Söllner’s work is concerned with the question: which framework–multiple strategy or single strategy– describes multi-attribute decision making best? In multi-attribute decision making we have to choose among two or more options. Cues can be consulted and each cue has some validity in reference to the decision criterion. If the criterion is an objective one (e.g., the quantity of oil), the task is referred to as probabilistic inference, whereas a subjective criterion (e.g., preference for a day trip) characterizes a preferential choice task. The multiple strategy framework is most notably the adaptive toolbox that includes fast and frugal heuristics as individual strategies. Single strategy frameworks assume that instead of selecting one from several distinct decision strategies, decision makers employ the same uniform decision making mechanism in every situation. The single strategy frameworks include the evidence accumulation model and the connectionist parallel constraint satisfaction model.
This post starts with the paper “Brains striving for coherence: Long-term cumulative plot formation in the default mode network,” authored by K. Tylén, P. Christensen, A. Roepstorff, T. Lund, S. Østergaard, and M. Donald. The paper appeared in NeuroImage 121 (2015) 106–114.
People are capable of navigating and keeping track of all the parallel social activities of everyday life even when confronted with interruptions or changes in the environment. Tylen et al suggest that even though these situations present themselves in series of interrupted segments often scattered over huge time periods, they tend to constitute perfectly well-formed and coherent experiences in conscious memory. However, the underlying mechanisms of such long-term integration is not well understood. While brain activity is generally traceable within the short time frame of working memory, these integrative processes last for minutes, hours or even days.
This post is a look at the book by Philip E Tetlock and Dan Gardner, Superforecasting– the Art and Science of Prediction. Phil Tetlock is also the author of Expert Political Judgment: How Good Is It? How Can We Know? In Superforecasting Tetlock blends discussion of the largely popular literature on decision making and his long duration scientific work on the ability of experts and others to predict future events.
In Expert Political Judgment: How Good Is It? How Can We Know? Tetlock found that the average expert did little better than guessing. He also found that some did better. In Superforecasting he discusses the study of those who did better and how they did it.
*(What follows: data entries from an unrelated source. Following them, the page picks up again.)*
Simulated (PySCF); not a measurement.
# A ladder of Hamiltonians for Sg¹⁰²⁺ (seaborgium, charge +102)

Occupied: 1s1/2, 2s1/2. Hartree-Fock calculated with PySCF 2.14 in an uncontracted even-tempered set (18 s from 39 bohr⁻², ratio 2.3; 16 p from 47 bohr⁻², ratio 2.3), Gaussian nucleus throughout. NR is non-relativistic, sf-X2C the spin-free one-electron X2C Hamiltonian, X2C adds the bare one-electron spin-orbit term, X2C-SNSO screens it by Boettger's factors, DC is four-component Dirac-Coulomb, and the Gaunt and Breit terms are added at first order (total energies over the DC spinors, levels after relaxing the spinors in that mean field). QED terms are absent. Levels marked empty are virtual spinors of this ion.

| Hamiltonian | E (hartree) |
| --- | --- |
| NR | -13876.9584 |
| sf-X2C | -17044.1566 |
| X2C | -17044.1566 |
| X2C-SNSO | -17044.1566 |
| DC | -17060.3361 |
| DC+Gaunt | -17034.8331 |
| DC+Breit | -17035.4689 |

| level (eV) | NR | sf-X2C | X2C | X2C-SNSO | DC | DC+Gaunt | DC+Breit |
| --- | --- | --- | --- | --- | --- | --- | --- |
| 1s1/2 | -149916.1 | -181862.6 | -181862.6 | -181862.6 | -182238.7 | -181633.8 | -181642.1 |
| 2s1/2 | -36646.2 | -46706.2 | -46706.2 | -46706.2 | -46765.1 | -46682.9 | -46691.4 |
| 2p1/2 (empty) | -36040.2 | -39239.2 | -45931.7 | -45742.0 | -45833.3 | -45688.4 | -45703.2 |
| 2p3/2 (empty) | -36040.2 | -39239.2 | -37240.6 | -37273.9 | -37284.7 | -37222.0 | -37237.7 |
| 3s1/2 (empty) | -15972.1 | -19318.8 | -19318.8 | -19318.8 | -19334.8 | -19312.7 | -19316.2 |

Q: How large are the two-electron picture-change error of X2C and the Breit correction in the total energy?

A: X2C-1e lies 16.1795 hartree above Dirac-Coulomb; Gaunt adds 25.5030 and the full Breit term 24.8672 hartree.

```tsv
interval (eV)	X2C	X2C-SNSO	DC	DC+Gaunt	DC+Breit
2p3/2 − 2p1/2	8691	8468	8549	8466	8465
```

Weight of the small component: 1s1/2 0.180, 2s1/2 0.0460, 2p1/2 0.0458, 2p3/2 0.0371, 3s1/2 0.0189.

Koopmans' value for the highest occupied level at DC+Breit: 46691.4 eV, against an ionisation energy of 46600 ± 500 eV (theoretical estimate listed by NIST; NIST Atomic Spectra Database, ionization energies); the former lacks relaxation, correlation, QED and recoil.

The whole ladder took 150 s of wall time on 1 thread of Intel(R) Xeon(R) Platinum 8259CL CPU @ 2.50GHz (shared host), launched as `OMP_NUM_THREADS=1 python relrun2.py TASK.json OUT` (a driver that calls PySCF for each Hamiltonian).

This is more or less a continuation of the previous post based on Andy Clark’s “Embodied Prediction,” in T. Metzinger & J. M. Windt (Eds). Open MIND: 7(T). Frankfurt am Main: MIND Group (2015). It further weighs in on the issue of changing strategies or changing weights (see post Revisiting Swiss Army Knife or Adaptive Tool Box). Clark has brought to my attention the terms model free and model based which seem to roughly equate to intuition/system 1 and analysis/system 2 respectively. With this translation, I am helped in trying to tie this into ideas like cognitive niches and parallel constraint satisfaction. Clark in a footnote:
Current thinking about switching between model-free and model based strategies places them squarely in the context of hierarchical inference, through the use of “Bayesian parameter averaging”. This essentially associates model-free schemes with simpler (less complex) lower levels of the hierarchy that may, at times, need to be contextualized
by (more complex) higher levels.
As humans, we have been able to use language, our social skills, and our understanding of hierarchy to extend our cognition. Multiplication of large numbers is an example. We cannot remember enough numbers in our heads so we created a way to do any multiplication on paper or its equivalent if we can learn our multiplication tables. Clark cites the example of the way that learning to perform mental arithmetic has been scaffolded, in some cultures, by the deliberate use of an abacus. Experience with patterns thus made available helps to install appreciation of many complex arithmetical operations and relations. We structure (and repeatedly re-structure) our physical and social environments in ways that make available new knowledge and skills. Prediction-hungry brains, exposed in the course of embodied action to novel patterns of sensory stimulation, may thus acquire forms of knowledge that were genuinely out-of reach prior to such physical-manipulation-based re-tuning of the generative model. Action and perception thus work together to reduce prediction error against the more slowly evolving backdrop of a culturally distributed process that spawns a succession of designed environments whose impact on the development and unfolding of human thought and reason can hardly be overestimated. Continue reading →
This post is based on the paper: “Multi-attribute utility models as cognitive search engines”, by Pantelis P. Analytis, Amit Kothiyal, and Konstantinos Katsikopoulos that appeared in Judgment and Decision Making, Vol. 9, No. 5, September 2014, pp. 403–419. This post does not look at persistence (post Persistence or delay (post Decision Delay) when you believe that you need more alternatives, but when to quit your search and stop within the available alternatives.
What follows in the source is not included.